Everybody Thinks They’re Sherlock Holmes
IT marketing which fails to utilize the most cutting-edge tech in marketing appointments or at expos and the like will lose clients, pure and simple. Sure, you may be consolidating resources in order to provide greater client benefit in the long run, but that’s not what prospective clients will see. Rather, they’ll have some idea that they can “see through” you. They’ll think to themselves: “Yeah, but why is this person really using antiquated technology to tender a presentation. Is it because his or her company isn’t making enough for them to afford the real stuff?”
You’ve heard it said that first impressions are important. Well, when it comes to making a sale for your IT services company, there’s quite a bit of truth to this. Fail to impress right off the bat with the presentation tools you bring to the table, you’ll have prospective clients write you off without even hearing what you have to say.
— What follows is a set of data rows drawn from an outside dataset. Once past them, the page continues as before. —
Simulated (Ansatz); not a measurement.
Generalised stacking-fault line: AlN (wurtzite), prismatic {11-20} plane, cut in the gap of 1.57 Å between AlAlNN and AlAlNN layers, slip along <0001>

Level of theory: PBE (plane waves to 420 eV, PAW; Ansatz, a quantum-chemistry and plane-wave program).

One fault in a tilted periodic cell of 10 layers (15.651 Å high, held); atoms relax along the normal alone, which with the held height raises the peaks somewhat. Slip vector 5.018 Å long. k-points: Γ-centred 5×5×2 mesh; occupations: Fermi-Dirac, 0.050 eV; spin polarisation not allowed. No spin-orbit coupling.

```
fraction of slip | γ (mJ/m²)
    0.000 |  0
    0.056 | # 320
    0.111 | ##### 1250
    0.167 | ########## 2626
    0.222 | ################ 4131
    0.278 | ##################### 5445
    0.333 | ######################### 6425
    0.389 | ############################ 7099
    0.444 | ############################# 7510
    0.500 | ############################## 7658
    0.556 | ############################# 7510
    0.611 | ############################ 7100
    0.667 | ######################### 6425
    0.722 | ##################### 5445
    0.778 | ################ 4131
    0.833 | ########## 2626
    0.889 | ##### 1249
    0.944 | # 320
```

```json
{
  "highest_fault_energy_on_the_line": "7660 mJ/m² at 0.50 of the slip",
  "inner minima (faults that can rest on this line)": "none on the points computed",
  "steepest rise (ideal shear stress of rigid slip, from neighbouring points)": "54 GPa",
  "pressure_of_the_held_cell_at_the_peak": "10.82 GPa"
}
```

IT marketing regularly deals with applications of the tech industry. The tech industry is always in development; that’s kind of par for the course these days. It’s been a trend for decades, when Moore discovered that processing power was doubling on itself every 12 to 18 months, and projected this development into the future using what has come to be known as “Moore’s Law.” Those who need tech services are specifically looking for a service provider to wow them. Their eyes are only looking “skin deep,” as the saying goes.
It’s a fundamental aspect of human nature, really, even beyond the tech sector. Look at a woman with a conservative, prudish costume that shows no skin, high-rimmed librarian glasses, and her hair in a bun hidden behind her head. Now throw some floppy hat over her. She looks unattractive, she looks like she came from some early thirties country farm, and ultimately, she’s going to turn a lot fewer heads than the less-attractive west coast socialite with everything on display and enough makeup to paint a skyscraper. Sure, the west-coast socialite is actually unattractive on the inside, and her outside is an illusion— it’s no better. But people aren’t savvy enough to fight off the visceral subconscious response that turns their head. Meanwhile, if the girl in conservative dress dolled herself up, she’d have all the wolves on Sunset Boulevard howling after her— perhaps one of the reasons she elected for the prudish presentation.
Certainly, MSP marketing isn’t the same as the dating game, but there are similarities that are worth consideration. You should be cognizant of this fundamental aspect of human psychology: that which is eye-catching will catch eyes. If you don’t ensure your company is full of the glitz and glamour of new technology, some sub-par solution misrepresenting themselves will snatch all your clients and misuse them while you struggle to retain your bottom line.
Play to The Situation’s Reality
From a marketing perspective, it makes sense to play to the truth of a meeting. Understand that people are fickle, and without planning around that fickle nature, you’re not going to close the deals you must. Once you come to this realization, you can design a budget which reflects the reality. Buy a projector of the most top-tier grade on the market. Get the newest iPad or tablet available. Find one of those paper-thin laptops and use the most aesthetically pleasing program you can find to conduct your presentation. Carry around a laser pointer— green or purple; red is outmoded these days. If you want the latest smartphone, all your salespeople should have a “smartwatch”— you get the idea. You want these amateur Sherlock Holmes impersonators to think they’ve got your number: that you’re an upwardly mobile, successful tech company, and the evidence is draped across you in technological hues.
Presentation: It’s Everything
When you have top-tier technology defining your service provisions, clients will:
• Assume you are more successful
• Pay more attention
• Be more likely to close
IT marketing services need to remember that presentation is everything, and you can’t over-emphasize the value of a first impression. So, make your first impression one that can’t be ignored, and deftly conveys cutting edge technological acumen.